Namespace Sdl.LanguagePlatform.Core.Tokenization
Classes
AutoLocalizationSettings
Contains specialized settings for auto-localization of tokens.
CurrencyFormat
Defines a currency symbol (e.g. $, £, USD) along with permissible options for positioning and separator
CustomUnitDefinition
Provides additional metadata for a custom unit when creating a recognizer for Measurement
DateTimeToken
A Token which represents a date or time expression.
GenericPlaceableToken
Represents a generic placeable token which is not one of the predefined placeable token classes. Generic placeable tokens can never be auto-localized, but may be auto-substitutable.
Match
A match object which is returned by FST, FSA, or regex matches
MeasureToken
A Token which represents a measurement, which consists of a numeric value and a unit.
NumberToken
A Token which represents a numeric value.
PrioritizedToken
A Token with an assigned priority, usually originating from a recognizer's priority. This class is for internal purposes only and should not be used in third-party applications.
SimpleToken
A Token which represents a simple token, such as a word, whitespace, or punctuation.
TagToken
A Token which encapsulates a tag in the input.
Token
Represents a generic, abstract token, which is a sequence of characters in the input. A token is identified using a tokenizer, which breaks up the sequence of characters in the input into a sequence of tokens. That token sequence is non-overlapping, but not necessarily contiguous.
TokenBundle
A special Token which represents a set of alternatives (i.e. an ambiguous analysis) of other tokens which cover the exactly same input span.
TokenizationContext
Holds additional metadata for tokenization for a given culture, such as any custom formats for Number, Date etc.
Interfaces
ILocalizableToken
Defines the interface for auto-localizable tokens. Localizable tokens have a value, and their surface representation ("text") can be automatically converted into a target culture representation, given the token's value and the target culture.
Enums
BuiltinRecognizers
Enumerates the known types of special token recognizers.
CurrencySymbolPosition
Defines the permissible positions for a currency symbol with respect to the currency amount
DateTimePatternType
Enumerates the different types of a date or time pattern.
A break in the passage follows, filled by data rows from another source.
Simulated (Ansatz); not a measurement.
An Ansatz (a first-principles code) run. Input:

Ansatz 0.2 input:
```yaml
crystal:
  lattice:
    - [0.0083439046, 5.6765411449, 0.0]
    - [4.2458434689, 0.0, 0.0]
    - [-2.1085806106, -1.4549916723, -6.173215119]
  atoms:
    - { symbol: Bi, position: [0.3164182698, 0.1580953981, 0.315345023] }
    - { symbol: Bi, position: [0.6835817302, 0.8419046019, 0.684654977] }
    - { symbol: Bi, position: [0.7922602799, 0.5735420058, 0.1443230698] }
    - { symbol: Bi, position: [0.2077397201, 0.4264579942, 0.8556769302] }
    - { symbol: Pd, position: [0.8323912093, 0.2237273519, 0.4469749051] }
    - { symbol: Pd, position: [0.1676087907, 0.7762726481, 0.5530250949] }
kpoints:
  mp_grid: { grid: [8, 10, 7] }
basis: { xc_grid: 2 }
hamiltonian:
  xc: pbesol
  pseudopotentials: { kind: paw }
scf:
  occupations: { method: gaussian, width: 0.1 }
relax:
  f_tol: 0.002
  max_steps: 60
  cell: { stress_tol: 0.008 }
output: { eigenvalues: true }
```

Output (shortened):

LocalizationParametersSource
Controls which tokens are used to obtain detailed localization parameters, such as the numeric group separator override, or whitespace handling between a number and the unit in measurements.
NumericSeparator
The numeric separators type which can occur in a number token.
Sign
The sign of a number
TokenizerFlags
Flags controlling tokenizer behaviour
TokenType
The type of a token, e.g. whether the token represents a word, punctuation, etc.
Unit
Enumerates the units known by the system. Only those units are listed which may require cross-system conversion (not yet implemented).
UnitSeparationMode
Controls how units are separated from the numeric value in measurements.